Is Going to College in the US Worth It?


Everyone has heard the adage: Get an education. We need an educated workforce. You will not get a good job without a college degree. Education is what will make our economy superior. (5) Is education worthwhile if you cannot find a job? Are college graduates finding jobs? The statistics support the idea that college education does increase your odds of finding work, but the rate of joblessness is increasing similar to all of the other employment categories. (10)(11)(12).

What if you could find work but it does not pay enough to make the debt worthwhile? Tuition costs have been rising faster than most prices (1), and since you generally cannot pay off these student loans until after you find work, the interest has more time to compound, making the debt harder to pay off. This effect is even more pronounced in a situation where it takes longer for someone to find work. Any delay in payments will allow the debt burden to swell back up again quickly. Statistics show that graduating from college, and doing it in the expected time are also key factors in paying off the debt.(6) Student loans are not just for people under 25. Two thirds of all borrowers are people over 40.(6) It can take as long as 25 years to pay back student debt depending on the amount borrowed and the terms.(1)

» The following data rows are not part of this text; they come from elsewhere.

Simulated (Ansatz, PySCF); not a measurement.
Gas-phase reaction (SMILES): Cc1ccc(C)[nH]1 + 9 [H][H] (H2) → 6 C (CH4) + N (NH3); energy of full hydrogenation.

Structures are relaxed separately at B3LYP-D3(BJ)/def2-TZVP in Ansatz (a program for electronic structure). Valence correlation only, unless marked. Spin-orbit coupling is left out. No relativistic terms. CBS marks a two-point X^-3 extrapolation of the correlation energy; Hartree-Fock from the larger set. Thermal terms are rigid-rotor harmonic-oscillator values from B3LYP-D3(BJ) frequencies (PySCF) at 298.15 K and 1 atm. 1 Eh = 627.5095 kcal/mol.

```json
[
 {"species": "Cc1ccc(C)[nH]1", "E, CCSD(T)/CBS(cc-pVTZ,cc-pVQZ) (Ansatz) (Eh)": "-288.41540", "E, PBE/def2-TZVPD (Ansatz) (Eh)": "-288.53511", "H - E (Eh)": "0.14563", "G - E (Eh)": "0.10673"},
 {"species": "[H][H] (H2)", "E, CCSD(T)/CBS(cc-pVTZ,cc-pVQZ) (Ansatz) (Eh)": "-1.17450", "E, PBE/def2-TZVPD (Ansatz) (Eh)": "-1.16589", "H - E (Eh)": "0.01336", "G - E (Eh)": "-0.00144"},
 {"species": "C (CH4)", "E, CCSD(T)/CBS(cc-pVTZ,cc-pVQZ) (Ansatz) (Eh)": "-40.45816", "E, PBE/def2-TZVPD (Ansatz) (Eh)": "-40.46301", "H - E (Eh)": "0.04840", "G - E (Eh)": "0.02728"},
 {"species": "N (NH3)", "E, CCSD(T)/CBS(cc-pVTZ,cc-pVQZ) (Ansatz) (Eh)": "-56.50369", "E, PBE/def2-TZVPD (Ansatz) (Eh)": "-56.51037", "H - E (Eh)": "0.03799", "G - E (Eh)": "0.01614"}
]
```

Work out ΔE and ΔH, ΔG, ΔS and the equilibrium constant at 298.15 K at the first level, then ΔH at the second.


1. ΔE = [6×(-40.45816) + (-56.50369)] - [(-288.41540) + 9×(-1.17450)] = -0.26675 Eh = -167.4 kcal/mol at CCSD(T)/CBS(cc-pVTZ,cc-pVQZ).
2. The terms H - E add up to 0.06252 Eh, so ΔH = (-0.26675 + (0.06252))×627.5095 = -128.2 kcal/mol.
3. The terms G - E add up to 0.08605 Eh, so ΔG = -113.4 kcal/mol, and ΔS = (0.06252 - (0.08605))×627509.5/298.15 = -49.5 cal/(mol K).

The interest rate on student loans is currently subsidized at 3.4%, but it could be higher depending on who finances the loan. (4) There is a US government bill that may pass that would double this rate to 6.8%.(9) Why is this necessary? At 870 billion dollars and exceeding credit card debt in America, student debt affects many people.(7) Issuing debt is not expensive – it is a contract on a piece of paper. The 3.4% rate is competitive when compared to other interest rates. A 30 year mortgage rate is under 4%. (13) If the issue is risk, wouldn’t doubling the rate increase the risk by making more people default? Already, more than 10% of all student loans have at least one late payment.(7)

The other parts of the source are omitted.